Sulfur-bearing molecules in a sample of early star-forming cores

TL;DR

This study investigates sulfur-bearing molecules in early star-forming cores using ALMA data, revealing their abundance dependence on temperature and gas dynamics, which informs sulfur chemistry models in dense interstellar regions.

Contribution

It provides the first comprehensive analysis of sulfur-bearing molecules in early dense cores, showing their abundance correlations and relation to physical conditions, advancing understanding of sulfur chemistry in star formation.

Findings

Sulfur molecule abundances increase with gas temperature.

Correlated abundances suggest a common chemical origin.
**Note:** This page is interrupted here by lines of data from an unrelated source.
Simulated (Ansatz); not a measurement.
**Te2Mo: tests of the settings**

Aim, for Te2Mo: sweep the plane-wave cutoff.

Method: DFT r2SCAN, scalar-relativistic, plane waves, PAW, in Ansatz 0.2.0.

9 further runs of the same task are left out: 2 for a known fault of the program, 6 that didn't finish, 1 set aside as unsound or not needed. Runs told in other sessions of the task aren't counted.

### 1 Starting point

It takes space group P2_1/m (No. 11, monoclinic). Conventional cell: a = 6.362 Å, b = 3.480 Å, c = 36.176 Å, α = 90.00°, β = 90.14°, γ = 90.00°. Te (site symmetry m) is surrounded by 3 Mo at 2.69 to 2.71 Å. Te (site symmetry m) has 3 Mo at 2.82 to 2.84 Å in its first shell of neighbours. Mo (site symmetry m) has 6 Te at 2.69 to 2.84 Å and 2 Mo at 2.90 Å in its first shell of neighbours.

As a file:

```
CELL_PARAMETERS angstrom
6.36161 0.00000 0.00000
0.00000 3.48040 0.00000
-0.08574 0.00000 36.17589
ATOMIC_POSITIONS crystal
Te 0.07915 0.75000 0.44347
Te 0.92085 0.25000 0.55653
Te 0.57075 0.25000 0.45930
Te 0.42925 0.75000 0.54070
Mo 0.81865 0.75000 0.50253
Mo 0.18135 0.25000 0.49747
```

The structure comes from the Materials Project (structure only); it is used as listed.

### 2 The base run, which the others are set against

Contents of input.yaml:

Oxygen-rich molecules are linked to warmer, turbulent gas.

Abstract

The sulfur content in dense molecular regions of the interstellar medium is highly depleted in comparison to diffuse clouds. The reason of this phenomenon is unclear, thus it is necessary to carry out observational studies of sulfur-bearing species towards dense regions, mainly at early evolutive stages to uncover the early sulfur chemistry. Using data from the Atacama Large Millimeter Array (ALMA) data archive, we investigated a sample of 37 dense cores embedded in the most massive infrared-quiet molecular clumps from the ATLASGAL survey. Lines of 34SO, SO2, NS, SO, SO+, and H2CS were analyzed and column densities of each molecular species were obtained. From the continuum emission, and two CH3OH lines, the 37 cores were characterized in density and temperature, and the corresponding H2 column densities were derived. The abundances of such sulfur-bearing species were derived and studied. We find that the abundances of the analyzed species increase with the growth of the gas temperature, suggesting that the chemistry involved in the formation of each of the analyzed molecule may have a similar dependence with Tk in the range 20 to 100 K. We find that the comparisons among abundances are, in general, highly correlated. Given that such correlation decreases in more evolved sources, we suggest that the sulfur-bearing species here analyzed should have a similar chemical origin. From the measured line widths we point out that molecules with oxygen content (34SO, SO2, SO, and SO+) may be associated with warmer and more turbulent gas than the other ones. H2CS and NS are associated with more quiescent gas, probably in the external envelopes of the cores. This work gives quantitative information about abundances that could be useful in chemical models pointing to explain the sulfur chemistry in the interstellar medium.